Chapter Outline
- Define temperature.
- Convert temperatures between the Celsius, Fahrenheit, and Kelvin scales.
- Define thermal equilibrium.
- State the zeroth law of thermodynamics.
- Define and describe thermal expansion.
- Calculate the linear expansion of an object given its initial length, change in temperature, and coefficient of linear expansion.
- Calculate the volume expansion of an object given its initial volume, change in temperature, and coefficient of volume expansion.
- Calculate thermal stress on an object given its original volume, temperature change, volume change, and bulk modulus.
- State the ideal gas law in terms of molecules and in terms of moles.
- Use the ideal gas law to calculate pressure change, temperature change, volume change, or the number of molecules or moles in a given volume.
- Use Avogadro’s number to convert between number of molecules and number of moles.
- Express the ideal gas law in terms of molecular mass and velocity.
- Define thermal energy.
- Calculate the kinetic energy of a gas molecule, given its temperature.
- Describe the relationship between the temperature of a gas and the kinetic energy of atoms and molecules.
- Describe the distribution of speeds of molecules in a gas.
- Interpret a phase diagram.
- State Dalton’s law.
- Identify and describe the triple point of a gas from its phase diagram.
- Describe the state of equilibrium between a liquid and a gas, a liquid and a solid, and a gas and a solid.
- Explain the relationship between vapor pressure of water and the capacity of air to hold water vapor.
- Explain the relationship between relative humidity and partial pressure of water vapor in the air.
- Calculate vapor density using vapor pressure.

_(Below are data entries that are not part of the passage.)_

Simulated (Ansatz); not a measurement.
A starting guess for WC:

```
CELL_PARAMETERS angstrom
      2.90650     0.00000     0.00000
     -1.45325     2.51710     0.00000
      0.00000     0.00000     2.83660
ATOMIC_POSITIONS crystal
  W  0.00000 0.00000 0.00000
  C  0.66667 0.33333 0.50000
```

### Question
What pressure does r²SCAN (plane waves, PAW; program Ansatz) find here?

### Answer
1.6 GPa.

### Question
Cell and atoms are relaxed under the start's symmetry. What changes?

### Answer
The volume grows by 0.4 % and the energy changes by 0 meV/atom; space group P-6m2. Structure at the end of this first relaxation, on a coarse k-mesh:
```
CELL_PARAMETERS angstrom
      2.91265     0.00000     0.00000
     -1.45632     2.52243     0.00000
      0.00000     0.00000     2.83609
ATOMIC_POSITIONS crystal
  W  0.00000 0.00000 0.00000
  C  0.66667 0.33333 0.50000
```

- Calculate humidity and dew point.
Heat is something familiar to each of us. We feel the warmth of the summer Sun, the chill of a clear summer night, the heat of coffee after a winter stroll, and the cooling effect of our sweat. Heat transfer is maintained by temperature differences. Manifestations of heat transfer—the movement of heat energy from one place or material to another—are apparent throughout the universe. Heat from beneath Earth’s surface is brought to the surface in flows of incandescent lava. The Sun warms Earth’s surface and is the source of much of the energy we find on it. Rising levels of atmospheric carbon dioxide threaten to trap more of the Sun’s energy, perhaps fundamentally altering the ecosphere. In space, supernovas explode, briefly radiating more heat than an entire galaxy does.
What is heat? How do we define it? How is it related to temperature? What are heat’s effects? How is it related to other forms of energy and to work? We will find that, in spite of the richness of the phenomena, there is a small set of underlying physical principles that unite the subjects and tie them to other fields.